Thw two obvious areas where these would be applied were projective geometry, and number theory (less then in fashion). The geometric use was connected with invariant theory[?]. There is a general linear group acting on any given space of quantics, and this group action is potentially a fruitful way to classify algebraic varieties (for example cubic hypersurfaces in a given number of variables).
In more modern language the spaces of quantics are identified with the symmetric tensors of a given degree constructed from the tensor powers of a vector space V of dimension m. (This is straightforward provided we work over a field of characteristic zero). That is, we take the nfold tensor product of V with itself and take the subspace invariant under the symmetric group as it permutes factors. This definition specifies how GL(V) will act.
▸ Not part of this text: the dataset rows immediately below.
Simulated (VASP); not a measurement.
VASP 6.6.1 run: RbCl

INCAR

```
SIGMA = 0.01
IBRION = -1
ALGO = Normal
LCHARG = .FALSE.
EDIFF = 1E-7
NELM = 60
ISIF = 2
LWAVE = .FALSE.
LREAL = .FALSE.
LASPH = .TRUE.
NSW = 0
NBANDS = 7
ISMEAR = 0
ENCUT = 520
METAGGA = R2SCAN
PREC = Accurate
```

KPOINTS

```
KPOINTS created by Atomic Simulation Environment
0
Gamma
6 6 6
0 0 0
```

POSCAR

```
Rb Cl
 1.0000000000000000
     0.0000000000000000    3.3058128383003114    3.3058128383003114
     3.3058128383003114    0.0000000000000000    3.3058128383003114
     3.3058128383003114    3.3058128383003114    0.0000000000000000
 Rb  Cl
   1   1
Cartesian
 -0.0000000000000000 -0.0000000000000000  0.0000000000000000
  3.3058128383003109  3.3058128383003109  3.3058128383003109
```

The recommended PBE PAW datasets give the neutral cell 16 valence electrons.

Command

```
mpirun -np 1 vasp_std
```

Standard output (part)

It would be a possible direct method in algebraic geometry, to study the orbits of this action. More precisely the orbits for the action on the projective space formed from the vector space of symmetric tensors. The construction of invariants would be the theory of the coordinate ring of the 'space' of orbits, assuming that 'space' exists. No direct answer to that was given, until the geometric invariant theory[?] of David Mumford[?]; so the invariants of quantics were studied directly. Heroic calculations were performed, in an era leading up to the work of David Hilbert] on the qualitative theory.
For algebraic forms with integer coefficients, generalisations of the classical results on quadratic forms to forms of higher degree motivated much investigation.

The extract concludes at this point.